The *xyz* coordinates of boreholes intersecting the geological surface can be used to create an approximation of the true geological surface by fitting through these points. In areas where the surface is featureless and flat only a few widely spaced boreholes are required to give a reasonably accurate representation of the surface. In areas where there are rapid changes in depth over a relatively small area (i.e. more geologically complex areas) a higher density of boreholes is required. The uncertainty arising from changes in complexity over a surface and its relationship to boreholes can be estimated using a computer intensive approach, as follows.

Resample (with replacement) the

*xyz*coordinates of geological surfaces in boreholes used in the model.Fit a surface to the resampled borehole coordinates on a given grid.

Carry out steps (1) and (2) many times (e.g. 500–1000), recording the surface positions on the interpolated grid for each iteration.

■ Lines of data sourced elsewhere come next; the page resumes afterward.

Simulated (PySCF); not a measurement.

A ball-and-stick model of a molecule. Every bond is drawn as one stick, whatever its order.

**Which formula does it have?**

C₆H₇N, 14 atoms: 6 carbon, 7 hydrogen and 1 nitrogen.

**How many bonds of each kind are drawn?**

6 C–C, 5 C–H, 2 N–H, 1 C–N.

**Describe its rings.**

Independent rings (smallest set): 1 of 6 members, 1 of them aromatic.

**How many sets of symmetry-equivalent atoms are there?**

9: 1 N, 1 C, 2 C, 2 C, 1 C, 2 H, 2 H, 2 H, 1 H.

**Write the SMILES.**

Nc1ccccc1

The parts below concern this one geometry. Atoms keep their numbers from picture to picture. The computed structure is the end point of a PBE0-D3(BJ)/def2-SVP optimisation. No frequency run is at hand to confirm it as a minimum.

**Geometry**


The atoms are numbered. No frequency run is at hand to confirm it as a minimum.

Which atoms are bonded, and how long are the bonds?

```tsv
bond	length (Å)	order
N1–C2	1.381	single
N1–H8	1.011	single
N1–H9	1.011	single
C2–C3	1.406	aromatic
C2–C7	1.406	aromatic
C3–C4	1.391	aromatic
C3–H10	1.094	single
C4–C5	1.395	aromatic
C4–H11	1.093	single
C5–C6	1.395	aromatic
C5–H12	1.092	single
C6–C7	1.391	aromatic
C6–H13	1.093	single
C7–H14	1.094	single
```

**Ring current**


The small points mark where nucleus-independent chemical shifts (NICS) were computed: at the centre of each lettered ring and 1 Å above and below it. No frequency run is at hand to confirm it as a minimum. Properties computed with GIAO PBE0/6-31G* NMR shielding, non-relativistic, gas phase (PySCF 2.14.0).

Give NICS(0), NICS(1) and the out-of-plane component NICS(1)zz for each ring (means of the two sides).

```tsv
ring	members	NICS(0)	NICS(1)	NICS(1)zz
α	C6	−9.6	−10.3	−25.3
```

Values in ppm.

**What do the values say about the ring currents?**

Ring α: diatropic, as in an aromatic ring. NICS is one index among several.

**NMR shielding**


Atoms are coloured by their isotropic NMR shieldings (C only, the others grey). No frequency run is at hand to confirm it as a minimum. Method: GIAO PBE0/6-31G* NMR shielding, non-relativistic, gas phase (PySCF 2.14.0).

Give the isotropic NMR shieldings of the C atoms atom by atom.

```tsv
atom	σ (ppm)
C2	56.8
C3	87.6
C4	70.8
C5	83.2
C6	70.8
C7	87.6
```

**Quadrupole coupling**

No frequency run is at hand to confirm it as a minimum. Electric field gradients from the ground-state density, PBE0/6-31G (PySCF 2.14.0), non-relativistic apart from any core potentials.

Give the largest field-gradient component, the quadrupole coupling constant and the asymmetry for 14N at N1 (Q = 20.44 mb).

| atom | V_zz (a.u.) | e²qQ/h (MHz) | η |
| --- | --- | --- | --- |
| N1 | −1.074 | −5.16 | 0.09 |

Measure the 95% confidence limit on the interpolated depths on the grid obtained for each iteration, to give an estimate of uncertainty.

## Combined uncertainty

The identified factors contributing to uncertainty (geological complexity, data density and data quality) were combined by adding the square root of the sum of the squares of the sources of uncertainty (Ellison *et al*. 2000) to produce an overall uncertainty for the modelled surface. This empirical approach produces a combined uncertainty that fits with the intuitive expert judgement rules and allows prediction of uncertainty at any point on our interpolated surface. This approach was applied to each surface in the model. Given that the uncertainty model for a given surface uses the *xyz* coordinates of the boreholes or other raw data points and some expert judgement, it may be possible to use these inputs and the uncertainty output as an ‘expert system’ to predict uncertainty in other situations without the intervention of the expert. To test this possibility, the uncertainty results from one surface were chosen and converted into an expert model. The model was then applied to other surfaces and compared with the results of the empirical combination of data density and geological complexity already described.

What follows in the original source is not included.